Out-Law News | 19 Jan 2023 | 5:14 pm | 2 min. read
Germany’s Federal Minister of Justice Marco Buschmann said he wants to strengthen Germany as “a location for justice" internationally. He said that in times of global supply chains and international trade in goods, cross-border legal disputes are becoming more and more frequent and depend on quick and professional resolution. For this reason, his ministry published a key issues paper (3-page PDF/78 KB – only available in German) in January 2023. The aim is to enable Germany to establish commercial courts at selected higher regional courts.
The commercial courts are to be available for cases with amounts in dispute above a certain level and to conduct the proceedings swiftly, if desired also in English and with a verbatim record. The paper proposes a threshold of €1 million amount in dispute. Where disputes above this amount are concerned, the parties should be allowed to "skip" a hearing before the regional courts.
The commercial courts are to have first-instance jurisdiction if the parties agree on this jurisdiction. In the event of an appeal, the Federal Supreme Court is to have jurisdiction. Here, too, it should be possible to conduct the proceedings entirely in English.
In addition, the German federal states would be given the opportunity to ensure that certain commercial disputes can also be conducted in English at selected regional courts, provided that the parties agree on this and there is an "objective reason" for choosing this language. Cooperation between the German states for joint English-language chambers would also be possible.
"Whether Germany will actually become more attractive as a court location if the reform efforts are implemented remains to be seen," said Lisa Oettig, a litigation and arbitration expert at Pinsent Masons. "However, the possibility of conducting major commercial law proceedings entirely in English is an unreservedly positive signal for Germany as a business location."
In addition, the ministry’s paper provides for better protection of trade secrets in commercial litigation proceedings. "To this end, the procedural regulations under the Trade Secrets Protection Act are to be extended to all civil proceedings," the paper states. Currently, it is possible to exclude the public for part of a hearing in order to protect trade secrets. In future, however, trade secrets are to be protected earlier, namely as soon as the lawsuit is filed.
Up to now, it has been impossible to conduct commercial disputes before German courts entirely in English. Although the interpreter can be dispensed with if all parties agree to negotiate in English, the statement of claim must always be filed in German, as must all other documents. Court decisions are also always issued in German. Because of these obstacles, cases involving major commercial disputes are usually heard abroad or before private arbitration courts.
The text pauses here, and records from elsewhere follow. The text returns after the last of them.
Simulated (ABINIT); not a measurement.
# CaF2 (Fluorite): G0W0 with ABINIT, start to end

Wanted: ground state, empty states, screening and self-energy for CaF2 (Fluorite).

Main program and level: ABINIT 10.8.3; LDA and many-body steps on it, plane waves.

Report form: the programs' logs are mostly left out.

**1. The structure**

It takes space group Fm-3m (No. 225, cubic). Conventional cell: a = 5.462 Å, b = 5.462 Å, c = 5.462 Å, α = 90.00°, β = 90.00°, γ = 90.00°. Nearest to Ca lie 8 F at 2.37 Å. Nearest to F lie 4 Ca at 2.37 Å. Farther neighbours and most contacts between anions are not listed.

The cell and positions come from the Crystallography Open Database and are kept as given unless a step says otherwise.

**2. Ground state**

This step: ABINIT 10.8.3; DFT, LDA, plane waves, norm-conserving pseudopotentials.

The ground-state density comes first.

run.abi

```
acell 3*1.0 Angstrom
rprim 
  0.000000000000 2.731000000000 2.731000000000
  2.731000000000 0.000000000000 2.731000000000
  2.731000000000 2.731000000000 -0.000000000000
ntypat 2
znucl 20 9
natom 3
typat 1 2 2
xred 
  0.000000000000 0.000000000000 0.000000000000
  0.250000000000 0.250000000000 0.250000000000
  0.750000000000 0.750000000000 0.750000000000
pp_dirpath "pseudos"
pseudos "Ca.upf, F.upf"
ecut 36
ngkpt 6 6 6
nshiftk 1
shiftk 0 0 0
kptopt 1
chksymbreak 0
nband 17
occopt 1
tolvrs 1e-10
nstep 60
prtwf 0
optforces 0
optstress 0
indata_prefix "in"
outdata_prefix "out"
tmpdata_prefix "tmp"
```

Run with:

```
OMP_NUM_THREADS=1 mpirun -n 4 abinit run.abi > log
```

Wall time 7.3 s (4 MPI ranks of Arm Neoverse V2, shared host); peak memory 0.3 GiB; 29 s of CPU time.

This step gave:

"With the Chambers for Commercial Matters (Kammern für Handelssachen, KfH for short), German regional courts already have specialised panels for commercial matters - but apparently this purely technical specialisation does not go far enough, as the sharply declining case numbers at the Chambers for Commercial Matters show", said Johanna Weißbach, also an expert in litigation and arbitration at Pinsent Masons.
According to Prof. Dr Thomas Riehm of the University of Passau, the loss of attractiveness of German courts in commercial disputes can even be measured in numbers: In his 2022 law journal article "Germany's 'Commercial Courts' on Trial", he writes, among other things, that the number of settled cases at the Chambers for Commercial Matters has fallen from 40,468 settled cases in 2010 to 22,502 in 2020. This is a decrease of about 44 % within ten years.